China plans to bring forward annual corn sales despite a saturated domestic market and some warehouses may be forced to offload inferior corn in an effort to clear a mounting stockpile, said industry sources. There is no official figure on how much stock will be dumped on the market, possibly as early as December, but the release will likely accelerate a year-long rout in prices and crimp domestic appetite for grain, reinforcing concerns among major exporters like the United States.
China Grain Reserves Corp (Sinograin) may start releasing old stocks before April, four months earlier than usual, several industry sources said. Sinograin declined to comment. This year the government only managed to sell 4.06 million tonnes. China's corn stockpile is expected to hit 200 million tonnes by April, equivalent to one year of China's consumption.
"Government authorities are planning sales of old corn stocks at a lower-than market price to some selected companies, but timing, volume and prices have yet finalised," said one official source who declined to be identified. Beijing may not release a large volume of state stock before its current stockpile scheme ends in April, but it is likely to sell a volume of below one million tonnes of old stock to ethanol and alcohol makers, said the source.

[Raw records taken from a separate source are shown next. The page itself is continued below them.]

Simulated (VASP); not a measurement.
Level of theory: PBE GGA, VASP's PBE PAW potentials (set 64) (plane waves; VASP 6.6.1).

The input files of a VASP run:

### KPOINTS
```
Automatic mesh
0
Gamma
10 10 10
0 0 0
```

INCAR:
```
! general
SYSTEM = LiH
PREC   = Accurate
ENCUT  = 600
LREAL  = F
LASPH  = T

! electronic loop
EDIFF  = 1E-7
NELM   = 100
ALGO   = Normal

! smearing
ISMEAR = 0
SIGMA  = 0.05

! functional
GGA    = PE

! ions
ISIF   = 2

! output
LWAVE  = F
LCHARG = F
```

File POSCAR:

The source said the price may be higher than 1,500 yuan ($233.47) per tonne talked in the market. Beijing is currently buying corn for state reserves in the northeast at a price of 2,000 yuan a tonne, aiming to boost rural income. The support price is more than 20 percent higher than global prices. Some commercial warehouses that store on behalf of Sinograin will be forced to offload stocks as government grain authorities step up checks and are cracking down on purchases of inferior corn for state reserves, two other sources said.
"Some warehouses have failed to comply but boosted buying, at a pace too fast that has aroused the government's attention," said one source familiar with the plan. Some warehouses in Jilin and Heilongjiang have been ordered to stop stockpiling, the move could force these warehouses to dump corn at domestic market as early as this month, they said. "This crackdown will definitely be a big blow to the market," said one source.
Beijing has had to consider new measures to sell down its stocks amid fears that some of the older grain is no longer fit for human consumption, the official People's Daily said on Monday. These include sales restricted to designated sectors such as alcohol, ethanol and feed, it said. The reserve typically auctions off a certain tonnage of corn each year after the stockpile scheme ends. "They would (normally) wait until May 1 to start sales. But if you've stored for so long, and stocked so much corn, then what do you do?," said Li Qiang, chief analyst Shanghai JCI Intelligence Co Ltd.